Friday, 22 April 2016

3d unprinting

3d printing, or as NASA calls it, additive manufacturing is destined to play a big part in future space work, test work has already been done building complex metal parts on earth and plastic parts have been manufactured in space. The next big launcher the SLS will use 3d manufactured parts to allow it to be lighter, complex geometries can be created in a single piece, removing the need for joining. See here.
Plans have been made and experiments have taken place, about using lunar or martian regolith+
 to construct habitats. I would expect experiments to take place on the moon with the next 5 to 10 years. See here. In 2015, NASA ran a habitat design challenge see here.
The return to the moon is a staging post and practice for going to mars, there is little point simply repeating the Apollo mission, with the advance in robotics in the intervening 50 years the work of Apollo could be added to with a single human going. The only real justification for sending people is the practice for Mars, to see how bodies cope with long-term low gravity and high radiation.
If I was going to Mars, I would want a lot of infrastructure in pace both in mars orbit and on the surface. Enough to extend a mission almost indefinitely, in the event of a great discovery or failure of one part of the  return system, some have even planned one way missions, which there would be no lack of volunteers for. While with the SLS it should be possible to launch a lot of equipment and with Bigelow's inflatable system get a lot of space out of it, it would be costly. So 3D construction of some of the habitats, even if it is only unpressurised shelters for equipment is almost a requirement. You have to launch the 3d printer and any the equipment to fit out the structure but that is all.
Or is it.
A large part of what lands on either the moon or mars will stop being useful the minute it hits the ground, other bits like heat shields etc will stop being useful before even then and will have been ejected along with other parts. Some of the parts like tankage might be useful but unless it is for spares the majority of the mass, engines, control system etc will be waste.
Unless of course in addition to the 3d printer, a 3d dismantle is taken along, capable of disassembling the redundant decent stage into materials suitable for 3d printing, not perhaps by the construction robot, but doors, wiring etc. Large chunks of a metal descent stage would be recyclable but a little extra care could increase the reprocessed percentage. Plastics could be recycled via Thermal depolymerization, metals by simply sorting, as the recycler is grinding them with a very low energy budget and of course as little mass as possible.
Using similar equipment on earth the could allow the removal of complex equipment from confined spaces or the energy efficient recycling of used aircraft or cars without a complex separation process.

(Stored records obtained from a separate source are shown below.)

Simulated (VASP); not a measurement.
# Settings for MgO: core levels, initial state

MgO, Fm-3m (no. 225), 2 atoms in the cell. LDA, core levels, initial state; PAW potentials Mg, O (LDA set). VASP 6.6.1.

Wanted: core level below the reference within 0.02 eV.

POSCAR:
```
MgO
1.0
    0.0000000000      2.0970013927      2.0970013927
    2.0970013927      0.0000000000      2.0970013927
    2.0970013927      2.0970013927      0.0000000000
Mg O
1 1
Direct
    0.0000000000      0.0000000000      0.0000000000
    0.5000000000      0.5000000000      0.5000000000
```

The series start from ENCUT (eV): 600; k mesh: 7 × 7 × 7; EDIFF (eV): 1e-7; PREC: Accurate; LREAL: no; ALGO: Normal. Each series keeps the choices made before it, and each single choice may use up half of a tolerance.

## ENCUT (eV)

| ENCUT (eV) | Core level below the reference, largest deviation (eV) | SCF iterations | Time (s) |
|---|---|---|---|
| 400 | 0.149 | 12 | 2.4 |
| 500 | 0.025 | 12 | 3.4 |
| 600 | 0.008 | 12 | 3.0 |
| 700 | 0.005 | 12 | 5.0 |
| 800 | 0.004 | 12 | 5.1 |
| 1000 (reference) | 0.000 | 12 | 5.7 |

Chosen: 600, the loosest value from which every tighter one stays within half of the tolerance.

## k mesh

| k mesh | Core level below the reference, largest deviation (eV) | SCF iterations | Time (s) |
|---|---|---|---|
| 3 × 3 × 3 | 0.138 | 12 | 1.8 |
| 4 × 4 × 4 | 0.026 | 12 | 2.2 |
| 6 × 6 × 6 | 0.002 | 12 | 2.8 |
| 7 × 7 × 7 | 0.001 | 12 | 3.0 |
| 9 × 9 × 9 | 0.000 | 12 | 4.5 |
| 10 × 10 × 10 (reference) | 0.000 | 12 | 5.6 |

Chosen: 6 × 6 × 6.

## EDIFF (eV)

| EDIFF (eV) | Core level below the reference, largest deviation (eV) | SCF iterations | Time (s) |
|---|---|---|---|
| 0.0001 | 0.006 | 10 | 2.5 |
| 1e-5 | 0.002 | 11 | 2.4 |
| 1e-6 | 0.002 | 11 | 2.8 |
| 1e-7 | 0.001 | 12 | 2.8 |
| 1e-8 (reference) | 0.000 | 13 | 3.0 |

  1. I think you're right in that recycling on the Moon/Mars is the way forward, if for no other reason than the fact that otherwise we'd need to implement some sort of weekly bin collection and work out how to build landfill sites.

    And if you think about it, if you did that, you wouldn't need to take all that much with you in raw materials. In fact, if you were weren't planning on doing a return trip, the spacecraft that took you there would probably be all the raw materials you'd need.

    1. The real problem is were to get the multicoloured bins.